It’s seeing my Aji do something so thoughtful and sweet for a Chinese woman he doesn’t even know. It’s seeing the look of revelation on the Chinese woman’s face and the micro-scale reconciliation between the two ethnic groups there in that moment in that noodle shop.

It’s acquiring a friend and a dear brother and meeting his family. It’s spending time in their home and drinking their tea. It’s climbing mountains together. It’s taking long bus trips together and playing Uno to pass the time. It’s living in the same house. It’s cooking his meals. It’s getting a call on April 14th that his house collapsed in the earthquake and he is gone. It’s grieving deeply. It’s throwing up from sadness. It’s coming back here and deciding to honor his death by loving the people he loved. It’s doing good in his memory.

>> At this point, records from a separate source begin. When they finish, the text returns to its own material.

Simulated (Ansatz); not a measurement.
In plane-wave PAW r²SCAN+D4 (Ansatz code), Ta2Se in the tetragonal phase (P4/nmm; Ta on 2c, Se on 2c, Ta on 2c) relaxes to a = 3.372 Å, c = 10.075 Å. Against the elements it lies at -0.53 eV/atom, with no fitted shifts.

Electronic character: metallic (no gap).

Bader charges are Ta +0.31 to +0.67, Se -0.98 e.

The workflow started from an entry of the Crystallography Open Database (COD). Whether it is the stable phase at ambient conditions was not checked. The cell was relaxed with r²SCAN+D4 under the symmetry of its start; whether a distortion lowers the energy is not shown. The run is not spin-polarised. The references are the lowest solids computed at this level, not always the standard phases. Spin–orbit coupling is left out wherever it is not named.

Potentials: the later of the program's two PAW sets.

It’s the other life I live over here. These things are a fraction… a FRACTION… of the million ways that this place has my heart. I’ve seen, and I’m responsible. And I’m ruined. And I wouldn’t want to be rebuilt. I am ruined for life that is not life at all. And I am in love to the hilt with life that is real, true, sweating, bleeding, breathing, painstaking, breathtaking, REAL LIFE.

The bathroom’s been free for a long time now. But the can, it is opened, and the worms, they are everywhere.

1 comment:

Reba said...

Oh, wow. Amazing. What an amazing post and insight. What incredible work God is doing through them! Thank you SO much for sharing!